Grand River Branch
United Empire Loyalists' Association of Canada
Selected Reprints from the
Grand River Branch Newsletter, Branches
"Remembering African-American Canadian Settlement In Brantford"
Angela E.M. Files, May 1999, Vol.11 No.1, Pages 6-9
The Historical Background of Black Settlers in Brantford
The Black refugees who fled to Ontario knew that there were anti-slavery laws in place in this country. On June 29, 1793, Lieutenant-Governor John Graves Simcoe introduced the first anti-slavery legislation during the second session of the Legislative Assembly of Upper Canada. By legally forbidding the importing of any more slaves into the province and freeing twenty-year old offspring of slaves, Upper Canada became a safe haven for these oppressed people and Brantford was one of the many stops of the Underground Railroad in Ontario.

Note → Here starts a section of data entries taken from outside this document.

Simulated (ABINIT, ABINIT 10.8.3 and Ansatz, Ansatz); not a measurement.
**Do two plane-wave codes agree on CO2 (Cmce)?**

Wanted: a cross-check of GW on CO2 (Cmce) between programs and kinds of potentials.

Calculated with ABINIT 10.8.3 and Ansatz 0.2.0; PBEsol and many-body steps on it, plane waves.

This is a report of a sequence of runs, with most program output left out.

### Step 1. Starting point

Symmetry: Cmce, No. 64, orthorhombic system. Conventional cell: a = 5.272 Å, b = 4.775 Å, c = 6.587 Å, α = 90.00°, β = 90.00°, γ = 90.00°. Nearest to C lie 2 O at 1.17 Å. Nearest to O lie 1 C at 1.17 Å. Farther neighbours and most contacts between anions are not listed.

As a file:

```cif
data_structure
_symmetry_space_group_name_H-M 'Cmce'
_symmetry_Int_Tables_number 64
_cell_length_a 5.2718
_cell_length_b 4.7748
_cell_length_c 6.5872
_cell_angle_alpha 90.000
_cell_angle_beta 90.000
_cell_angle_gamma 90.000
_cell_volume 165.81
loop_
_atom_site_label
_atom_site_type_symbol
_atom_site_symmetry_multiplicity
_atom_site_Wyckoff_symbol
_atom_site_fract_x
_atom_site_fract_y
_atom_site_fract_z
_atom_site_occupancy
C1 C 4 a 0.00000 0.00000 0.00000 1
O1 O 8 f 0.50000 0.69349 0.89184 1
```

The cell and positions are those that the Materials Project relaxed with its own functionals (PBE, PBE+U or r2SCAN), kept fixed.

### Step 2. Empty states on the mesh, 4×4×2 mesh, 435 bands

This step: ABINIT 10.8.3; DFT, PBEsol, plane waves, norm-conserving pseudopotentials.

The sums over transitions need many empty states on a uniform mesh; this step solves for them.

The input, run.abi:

The trail of freedom also stretched across the ocean when the British Parliament abolished slavery throughout the Empire, liberating some 200,000 slaves at the cost of 20,000,000 pounds sterling. Emancipation Day celebrations honoured the right to freedom of every human on the face of the earth and it was celebrated for many years to come in our country.
How did these men, women and children manage to travel to the British territory of Upper Canada? Some ex-slaves fled on their own, while others used the "Underground Railway", a system of co-operation among American anti-slavery activists by which refugees were secretly helped to reach the northern free states of Canada. Niagara and Detroit were the early termini on the routes by which the fugitives made their way to Ontario and liberty.
According to local oral history, Tuscarora Baptist Natives guided the refugees up the Grand River from Buffalo and Niagara Falls. The early Brantford British Methodist Episcopal and Baptist Church in St. Catharines served as a way station for the people coming from upstate New York and Ohio. Cargo and fishing vessels were used to cross the Great Lakes.
The catalyst which increased the migration of fugitive slaves to Upper Canada was the passage of the second American Fugitive Slave Act, amending and supplementing the original Act of 1793. The new law enabled slave owners to hire slave catchers to reclaim their human chattels. Any person who aided a fugitive slave was committing an act of treason. The northern states became a hunting ground for the slave owners and their agents. With the passage of this legislation, the exodus of refugee slaves to Canada increased until the commencement of the American Civil War. During this time, an Anti-Slavery Society was formed at Knox Presbyterian College in Toronto.
On April 14, 1861, the forces of the southern Confederacy fired on South Carolina's Fort Sumter, initiating the American Civil War. The following year, President Abraham Lincoln issued the Emancipation Proclamation, abolishing slavery in the Confederate States as of January 1, 1863. On April 5, 1865, Confederate General Robert E. Lee surrendered at Appomattox, Virginia, effectively ending the war. In December of that year, the Thirteenth Amendment to the United States ' Constitution was ratified, outlawing slavery throughout the nation.
Canadian feelings generally favoured the northern states because of the strong and widespread sentiment against slavery. After the Civil War, some ex-slaves returned to their families and the warmer climes of the southern states. This second exodus decreased the population of African-Canadian communities. Later, immigrants from the West Indies augmented these populations.
During the first 60 years of the nineteenth century, groups of pro-British African-Americans and escaped slaves migrated from the United States and formed their own communities in parts of Upper Canada (now Ontario).
Black communities flourished in Amherstburg, Essex County, Collingwood, Grey County, Chatham, Dawn (Dresden), Haldimand County, Hamilton, Wilberforce (Lucan), Niagara Falls, Elgin (North Buxton Township), Kent County, St. Catharines, Toronto, York County, Windsor, Oxford County, Woodstock and Brantford.
We wish to remember the African-American-Canadian settlers who founded a community in the East Ward area of Brantford. There they built the British Methodist Episcopal Church, known today as S. R. Drake Memorial Church and formed their own school in the early 1830's when their children were barred from the common schools of the day. Today, the school no longer stands but the S. R. Drake Memorial Church reminds us all of the early black settlement along the Grand River.